Additionally, there are further generic issues with new data. One challenge is summarizing continuous data to reveal short-term and long-term dynamics patterns, such as demand and traffic. Another challenge is the development of algorithms or AI methods for identifying critical data points/regions, e.g., from continuous monitoring by video cameras. An important area for development is cross-checking and validating new data sets by combining different data sources. One primary application is tour generation by combining vehicle GPS data with infrastructure and location data from geoinformation services to infer vehicle activities and locations (loading, unloading, cross-loading, consolidation), rest and refueling stops, and waiting times. For demand modeling or planning, the tours need to include vehicle parking data for planning loading, unloading, consolidation, rest, and refueling stops. Finally, methods must be developed to understand the representativeness or generalizability of patterns found in Big Data.

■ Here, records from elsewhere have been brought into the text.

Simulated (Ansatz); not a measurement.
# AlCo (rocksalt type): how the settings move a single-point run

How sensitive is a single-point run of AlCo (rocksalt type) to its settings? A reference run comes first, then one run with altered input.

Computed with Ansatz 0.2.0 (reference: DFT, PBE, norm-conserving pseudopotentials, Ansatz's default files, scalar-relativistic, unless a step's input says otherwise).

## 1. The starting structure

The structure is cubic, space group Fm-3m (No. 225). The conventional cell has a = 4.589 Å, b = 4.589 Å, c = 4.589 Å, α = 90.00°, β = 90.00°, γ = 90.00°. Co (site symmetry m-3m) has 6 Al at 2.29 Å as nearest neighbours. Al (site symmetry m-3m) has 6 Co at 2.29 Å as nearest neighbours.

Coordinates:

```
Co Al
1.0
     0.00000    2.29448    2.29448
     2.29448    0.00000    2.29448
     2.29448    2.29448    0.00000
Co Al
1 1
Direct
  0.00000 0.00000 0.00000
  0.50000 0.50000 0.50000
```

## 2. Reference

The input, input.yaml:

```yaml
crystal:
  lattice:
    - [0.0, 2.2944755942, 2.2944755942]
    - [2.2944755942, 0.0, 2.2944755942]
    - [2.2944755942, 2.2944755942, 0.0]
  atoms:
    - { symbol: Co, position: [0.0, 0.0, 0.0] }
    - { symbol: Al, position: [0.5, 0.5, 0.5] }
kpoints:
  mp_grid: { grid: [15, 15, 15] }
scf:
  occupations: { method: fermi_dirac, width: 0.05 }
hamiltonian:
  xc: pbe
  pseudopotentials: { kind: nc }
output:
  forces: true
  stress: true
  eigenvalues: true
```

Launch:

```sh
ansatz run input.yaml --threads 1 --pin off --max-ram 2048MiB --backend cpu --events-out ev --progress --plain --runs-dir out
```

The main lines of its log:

Mobile application usage data mining is a promising data source as mobile apps data output is constantly growing. Models, algorithms, and AI could be implemented using mobile data to identify freight vehicles, e.g., light trucks, from other vehicle types (Iwan et al. 2014; Keimer et al. 2018). Data collected by a mobile application can be used to enhance the energy and demand modeling, for example, by identifying adoption patterns or dependence on other factors (in time and space) that characterize different categories or groups of vehicles of large populations. Behavior analysis can provide a deeper understanding of behaviors and preferences beyond standard analytics. Similarly, location‑based social networks can be data mined (Dietz et al. 2020).

Achieving High Data Quality

Achieving high data quality includes identifying missing data points or inconsistencies in a data set between data points and accounting for these in the pattern analysis. As noted in the challenges section (i.e., “Technical”), a significant issue with Big Data is the development of analysis structures for ensuring high-quality data and understanding the range of uncertainty of the results. Procedures for data validation, both within and for data sets combining different sources, must be developed. Data sources, e.g., GIS and geoinformation location attributes (e.g., types of locations or names of companies visited), are often incomplete, error-prone, and with inhomogeneous levels of aggregation or categorization. Few studies have tried to address the problem of missing data for long durations other than applying conventional heuristics such as filtering or removing data based on simple rules. Improving this requires extensive domain knowledge of the applications and methods to account for the missing information (Nawaz et al. 2020).

Another aspect of improving data quality is the 'cleaning' aspect—identifying spurious data points from measurement and reporting device malfunctions. Methods for combining different tracking data sources (i.e., data fusion), such as GPS, aerial, and infrastructure tracking data, need to be developed. For example, combining cargo tracking (parcels, pallets, containers, bulk) and vehicle or transport system tracking data can be useful for logistics management.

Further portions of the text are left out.